(Above: my best friend Karen the giant, pushing the Washington Monument on a very typical insanely hot summer day in DC. This photo is from the Silly Pictures Archive of Rin & Karen that we use to blackmail each other from time to time.)
This weekend, Jon, I, and his two cousins went to see Night at the Museum 2: Battle at the Smithsonian (click on the link to view the trailer), AT the Smithsonian IMAX, so the whole experience was pretty trippy, particularly the scene when Ben Stiller and Amy Adams run into the Air & Space Museum where we were watching the movie. Now, I’m sure the Smithsonian had some hand in all this to create some incredible marketing on its behalf, because now I really want to go back to some of these museums that I hadn’t visited in years.
Now, here is a link to back up my theory behind Smithsonian’s marketing ploy: http://www.gosmithsonian.com/nightatthemuseummovie.
You can easily spend a week wandering through all of Smithsonian’s museums, but you will get a little bit museum-ed and monument-ed out. But since there’s so much to see in DC, I’m breaking this city down by theme, starting with Historic Washington. All this comes straight from a local who acts like a tourist – me! I figured it was about time and a little bit silly that I, living in one of America’s biggest tourist magnets, haven’t even bothered to cover it. Until now.

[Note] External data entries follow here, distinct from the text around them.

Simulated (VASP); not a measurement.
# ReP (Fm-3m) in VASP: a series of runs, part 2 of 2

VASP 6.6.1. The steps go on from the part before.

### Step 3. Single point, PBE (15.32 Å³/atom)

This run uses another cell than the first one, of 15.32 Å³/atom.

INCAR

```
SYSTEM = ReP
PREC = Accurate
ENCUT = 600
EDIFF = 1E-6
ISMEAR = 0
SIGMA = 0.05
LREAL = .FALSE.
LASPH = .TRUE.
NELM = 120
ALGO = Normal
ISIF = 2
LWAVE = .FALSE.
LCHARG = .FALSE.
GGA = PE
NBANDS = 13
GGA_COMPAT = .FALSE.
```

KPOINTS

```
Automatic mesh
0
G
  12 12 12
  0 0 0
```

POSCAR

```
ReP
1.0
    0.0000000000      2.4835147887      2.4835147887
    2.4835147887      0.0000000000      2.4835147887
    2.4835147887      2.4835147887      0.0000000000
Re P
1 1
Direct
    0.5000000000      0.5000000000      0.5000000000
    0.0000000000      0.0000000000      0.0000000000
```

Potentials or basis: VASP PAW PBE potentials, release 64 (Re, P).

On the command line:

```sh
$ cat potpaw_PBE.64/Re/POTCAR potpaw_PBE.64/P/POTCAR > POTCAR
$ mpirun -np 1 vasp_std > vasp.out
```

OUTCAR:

Smithsonian is actually made up of 19 museums. They are all free, so you can visit or skip areas without guilt other than that you’ve traveled all this way to Washington and are skipping parts of our national treasures. The following are museums I think are worth visiting, based solely on what is unique and Washingt0n-esque and may not necessarily be found in other cities: Air & Space Museum, American History Museum, The Hirshhorn Museum and Sculpture Garden (which has a good, but expensive, lunch place)(photo above), the National Zoo (the pandas are a must-see and even put a goofy grin of adoration on the faces of my cousin and his friend, two dudes in their 20’s who otherwise thought they were too cool), the National Portrait Gallery, and (if you don’t live in New York to enjoy the Museum of Natural History there) National Museum of Natural History. For some reason I believed there were several other museums that were part of Smithsonian, but don’t seem to appear on its Web site. Now, this list is not to say that the other museums are not worthwhile; but if I was pressed for time, I would focus more on what’s relevant to American history and government because that’s what I would be in town for – other people have their reasons. And that’s my disclaimer.
The National Mall
Get a bike, or even better, a Segway to explore our nation’s backyard. Watch out for flying softballs, frisbees and kickballs. Start from the U.S. Capitol (go on a Rotunda tour) and then roll over past the Washington monument (book tickets online or go to the kiosk at 15th Street and Jefferson the same day to ride to the top – a worthy visit), WWII, Vietnam and Korea, up to Lincoln. Then cycle out along the Tidal basin to view FDR and Thomas Jefferson. If it’s cherry blossom season, it’s even prettier. Of course, then you have to make your way over to the White House, but you can’t bike in front of it. You can bike behind it, but watch out for roller hockey players. Visiting the White House is best accomplished with a cardboard President Obama (see right, taken right before our wedding and after Obama’s election), and if you’re smart, you’ll start charging all the tourists $5 a photo. Bring a rain jacket or umbrella because it might suddenly break out into a ridiculous downpour.
(Note about downpours: I often get caught in them while running or biking, so I don’t look as ridiculous. But it’s particularly hilarious watching Probably Political Men in Suits with nowhere to hide following the five-step Rain Breakthrough. It consists of 1. Disbelief of the Rain, 2. Acknowledging the Rain, 3. Acknowledging they Left Umbrella At Home, 4. Acknowledging that Newspaper Over Head is Leaving Black Stains on White Collared Shirt, and 5. Acceptance and Trudging Along Street Anyway in Surrender. The whole process takes about four minutes.)
Other historical favorites
My niece and other small children seem to love the Building Museum, which is set inside a beautiful building itself and highlights architecture of American buildings. The reason children love it so much is because of the giant blocks that inspire future civil engineers in all of us.
Mt. Vernon. I have yet to visit George Washington’s estate, though I have mapped out the 18-mile bike path there. We were going to bike it one of these weekends until Jon got his bike stolen at Union Station. It’s worth a visit, I have been told, but prices are not cheap: $15 for adults (free for kids under 5!).
United States National Arboretum. A very widespread botanical garden that people like to bike around in. You can view the original Congressional columns and trees from the 50 states, among other fun things. Also, this photo was taken by the fantabulous Jaime Windon, our wedding photographer, during an engagement photo session with my sister & family.
Library of Congress. Another one I haven’t visited yet. Boy, I am a terrible local. I hear it is fantastic inside. Now it’s time for me to follow my own guide to historic DC! See you there!